Zzap


Faery Tale Adventure

Publisher: Microillusions
Machine: Commodore 64

 
Published in Zzap #49

Faery Tale Adventure

You don't have to be a brilliantly intelligent gamesplayer (like me) with thousands of admiring fans (like me) to know that there are some Amiga games which aren't ever going to translate that well to the C64. You know the sort of thing - Starglider 2, Dungeon Master, Carrier Command... and Faery Tale Adventure.

Come off it lads, you don't expect something which started life at about 50 quid and that got everyone shouting out state-of-the-art software left, right and centre, to go down smoothly as a spot of gnome punch with extra lizard's entrails on the C64. It doesn't.

Anyhow, here's the low-down on the story. Julian, Philip and Kevin are three namby pamby spoilsport brothers who've insisted on ruining the life of a bunch of stinking ghosts, goblins and ghouls. What the brothers are after is a magical talisman and they're prepared to go out into the big bad world of lakes, castles, manors and settlements to get their cowardy custard hands on it.

The Faery Tale Adventure

The adventure is graphically displayed and you pick options, get objects, use magic, etc using either the mouse or a combination of joystick and keyboard.

Sounds OK so far? Yeah, well it would be if it weren't for the pretty basic graphics and the incredibly long and tedious disk accessing time. Have they heard of data compression at Microillusion? Data compression, my foot! Even when you're just walking around samey ordinary grassland, there's a bit of disk access *every 10-20 seconds* and it takes about one minute of waiting around every time you walk in or out of a building!

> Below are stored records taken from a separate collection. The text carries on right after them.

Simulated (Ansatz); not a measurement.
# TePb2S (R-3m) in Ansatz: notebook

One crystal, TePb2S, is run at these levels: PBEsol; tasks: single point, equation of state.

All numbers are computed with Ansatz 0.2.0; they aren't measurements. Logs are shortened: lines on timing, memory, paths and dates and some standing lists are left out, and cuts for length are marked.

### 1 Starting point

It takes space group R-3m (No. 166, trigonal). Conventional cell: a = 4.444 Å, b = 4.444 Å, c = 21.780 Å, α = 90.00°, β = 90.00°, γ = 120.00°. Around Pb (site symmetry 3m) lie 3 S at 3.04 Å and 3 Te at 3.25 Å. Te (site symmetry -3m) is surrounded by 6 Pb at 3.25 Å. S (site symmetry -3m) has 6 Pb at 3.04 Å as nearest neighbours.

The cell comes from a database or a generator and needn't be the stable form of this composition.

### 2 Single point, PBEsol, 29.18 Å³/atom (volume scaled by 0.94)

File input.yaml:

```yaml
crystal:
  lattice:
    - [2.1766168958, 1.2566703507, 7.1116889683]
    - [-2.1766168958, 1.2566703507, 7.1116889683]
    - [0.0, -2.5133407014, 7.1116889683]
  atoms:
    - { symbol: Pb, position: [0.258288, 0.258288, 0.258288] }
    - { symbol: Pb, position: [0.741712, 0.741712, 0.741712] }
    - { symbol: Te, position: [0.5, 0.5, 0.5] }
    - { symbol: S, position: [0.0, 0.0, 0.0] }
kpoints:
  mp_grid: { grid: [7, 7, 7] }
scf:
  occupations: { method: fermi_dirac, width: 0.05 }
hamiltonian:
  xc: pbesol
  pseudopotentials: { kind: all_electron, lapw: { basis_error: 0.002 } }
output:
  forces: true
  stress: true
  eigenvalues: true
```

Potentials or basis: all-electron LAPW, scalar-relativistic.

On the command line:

Don't know about you, but I'd rather spend an afternoon washing my underpants than waste any time slobbering over a hot joystick waiting for another little bit to load. Especially with graphics as flickery and indistinguishable as this. I mean, if you're got a graphic adventure, you should be able to see a bit more of an object than just a blob.

Apparently, there's an in-depth game behind all this. And if you can be bothered to get any way into it at all you deserve a presentation Chuck Vomit perseverance medal. Oh yeah, and if you've already wasted 20 quid on it, bad luck! Hur, hur.